Underusing Snapshot Testing
I love snapshot testing. I often say something along the lines of
If I need to test something, I write a property/fuzz/randomized test. If I can’t fuzz, I write a snapshot test.
Still, today I’ve realized that I have not being using snapshot tests enough, and that I can improve my testing workflow further.
Perhaps I can improve your workflow too? Read on!
Snapshot Testing Introduction
The idea of snapshot testing is simple. First, you convert the outcome of a test to a textual representation. Then, you compare it with expected value, specified as an inline string literal, using textual diff. Finally, there’s a tool that will automatically update the literal in the source code to match the value actually observed.

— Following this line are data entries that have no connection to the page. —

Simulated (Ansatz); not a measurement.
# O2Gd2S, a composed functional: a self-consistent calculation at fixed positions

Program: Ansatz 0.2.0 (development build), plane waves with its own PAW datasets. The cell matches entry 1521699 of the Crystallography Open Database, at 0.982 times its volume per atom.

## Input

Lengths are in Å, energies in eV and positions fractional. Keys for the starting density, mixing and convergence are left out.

API-wise, it can look like this:
const Snap = @import("./testing/snaptest.zig").Snap;
const snap = Snap.snap;
test "basic arithmetics" {
    const result = 2 + 2;
    try snap(@src(),
        \\2 + 2 = 5
    ).diff_fmt("2 + 2 = {}", .{result});
}
          As written, the test will fail. However, if I change it to say
- ).diff_fmt("2 + 2 = {}", .{result});
+ ).update().diff_fmt("2 + 2 = {}", .{result});
          then running the test will update the “gold” value in the source code as a side effect. Here’s what this looks like in action (pardon me my amateur vim):
I explained how to implement this style of API on TigerBeetle blog: Snapshot Testing For The Masses
Permutations
The main benefit of this style of testing is that it makes software easy to change. When requirements change, and the shapes of data processed by software change, you only need to update the stringification function. New test output will be captured by re-running the tests once in update mode.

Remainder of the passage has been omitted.